Jewish at Grinnell: Rabinowitz Ericson

Published:
December 04, 2009

Deborah Rabinowitz Ericson ’71

My Experience: Deborah Rabinowitz Ericson ’71

I am writing because I am intrigued by The Grinnell Magazine’s call for stories about the unique perspectives of Jewish students  the Grinnell Experience. I am a secular Jew who graduated from Grinnell in 1971. I was born in New York City and lived there until I was 12. My Jewish identity was then something I took for granted as so many other Jews lived there. After this period, my family moved to a town west of Chicago where people were churchgoers and there were only a handful of Jewish families. My Jewish identity became problematic because I did not go to church like everyone else; it was not something I cared to talk about.

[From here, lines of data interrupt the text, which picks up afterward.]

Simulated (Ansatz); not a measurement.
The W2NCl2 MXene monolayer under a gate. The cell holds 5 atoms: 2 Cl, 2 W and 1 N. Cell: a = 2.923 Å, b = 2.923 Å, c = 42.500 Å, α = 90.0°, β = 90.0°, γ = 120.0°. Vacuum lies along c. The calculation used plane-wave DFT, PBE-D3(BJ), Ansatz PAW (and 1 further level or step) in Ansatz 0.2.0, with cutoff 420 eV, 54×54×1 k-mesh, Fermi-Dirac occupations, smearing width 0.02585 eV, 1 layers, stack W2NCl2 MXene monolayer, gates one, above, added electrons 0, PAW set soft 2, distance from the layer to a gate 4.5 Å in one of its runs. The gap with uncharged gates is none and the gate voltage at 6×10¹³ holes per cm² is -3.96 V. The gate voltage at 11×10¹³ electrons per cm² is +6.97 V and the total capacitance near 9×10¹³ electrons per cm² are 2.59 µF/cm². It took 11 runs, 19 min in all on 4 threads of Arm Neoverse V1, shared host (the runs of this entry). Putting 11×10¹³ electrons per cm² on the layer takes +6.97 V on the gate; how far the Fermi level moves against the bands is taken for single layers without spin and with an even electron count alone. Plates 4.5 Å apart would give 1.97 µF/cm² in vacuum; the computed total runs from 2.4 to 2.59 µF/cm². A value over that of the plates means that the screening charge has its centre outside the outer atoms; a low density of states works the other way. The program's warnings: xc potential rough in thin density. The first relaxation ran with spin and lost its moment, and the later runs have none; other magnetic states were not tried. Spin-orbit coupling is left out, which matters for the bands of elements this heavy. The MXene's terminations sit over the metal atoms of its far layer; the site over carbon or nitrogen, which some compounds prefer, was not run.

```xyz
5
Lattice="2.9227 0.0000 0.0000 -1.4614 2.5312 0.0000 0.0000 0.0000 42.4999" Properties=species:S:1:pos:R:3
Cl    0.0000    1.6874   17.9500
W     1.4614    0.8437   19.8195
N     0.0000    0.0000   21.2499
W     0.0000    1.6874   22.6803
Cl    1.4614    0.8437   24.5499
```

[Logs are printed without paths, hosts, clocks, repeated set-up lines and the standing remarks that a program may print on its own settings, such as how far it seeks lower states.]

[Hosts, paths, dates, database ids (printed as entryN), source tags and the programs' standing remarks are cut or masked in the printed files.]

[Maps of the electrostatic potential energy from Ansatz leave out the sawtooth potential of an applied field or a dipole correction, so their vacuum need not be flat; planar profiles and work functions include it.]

When it was time to apply to college, my Jewish identity had nothing to do with my choice, Grinnell College. Thinking back, there was very little that was Jewish at Grinnell: I was able to take a literature course on writers from the South but no course on Jewish writers, courses in French but no course in Yiddish. There was no Jewish club or Jewish worship on campus. There were, however, numerous Jewish students, imported from New York or California. Some of these became my friends, while others were campus stars, well-known names because of their particular personalities and interests. The lack of Jewish culture at Grinnell never bothered me, as I was used to living in a non-Jewish community and wasn’t looking for Jewish culture at school.

I do remember two experiences at Grinnell that were related to an interest in my Jewish identity. The first is a rather dim recollection of participation in a Jewish holiday at a synagogue in an Iowa city: I don’t recall exactly where. A group of Jewish students took a bus there in the evening. It must have been a conservative synagogue, as I remember sitting upstairs with women in a cramped space and that there was a lovely yellow glow from ornate lights on the ceiling. I didn’t know any of the people I went with, and the event didn’t feel meaningful: this was the only time I participated in Jewish services there.

The other Jewish experience occurred in my senior year at Grinnell when I applied for a culture stipend. The previous year I studied in Tours, France, as part of my French major. During the summer I visited Scandinavia, since I knew nothing about those countries. I also visited a cousin from Chicago who was just beginning her life in Israel. There I met Sephardic Jews and read a book about their second-class status in Israel. This topic introduced me to another Jewish identity, and I was disturbed that Jews mistreated other Jews, something that I knew nothing about. I chose to apply for Grinnell’s culture stipend with a project on Israel’s Sephardic Jews. Unfortunately, I formulated my application too naively. Instead of writing neutrally that I wanted to study the Sephardic Jews by doing fieldwork, I said that I hoped to do something to improve their social status. I came close to getting the stipend, and was interviewed by the committee, one of which was a Jewish political science professor. He seemed mostly uncomfortable having to discuss my application. The winner of the stipend was one of the Jewish campus stars who had a project on comic strips, a topic less provocative than mine.

Although I didn’t receive that stipend, I was later able to do fieldwork in a Jewish community, not in Israel, but in Stockholm. Instead of going to Israel on a stipend, I went back to Sweden to study for a year on an exchange program. My stay has been much longer, and I’m still here in Uppsala, Sweden. After a couple of years in Sweden, I decided to continue university studies: I completed the equivalent of a major in social anthropology at Stockholm University with a fieldwork study on Jewish identity in Stockholm. Using that, I was accepted to the Ph.D. program where I replaced Jewish identity with Swedish artists, and I wrote my thesis, “In the Stockholm Art World.” After that I worked at the department of social anthropology for many years doing research, teaching, and working as dean of undergraduate studies. I am now retired. I wonder if I would be living in Israel and working in other ways if I had received that culture stipend at Grinnell. That project was, in any case, the fi rst impulse for my career as a social anthropologist.

By the way, Uppsala has a very small Jewish community, so my Jewish identity is as low-key as ever. Maybe that’s why I responded to Grinnell Magazine’s call for Jewish stories.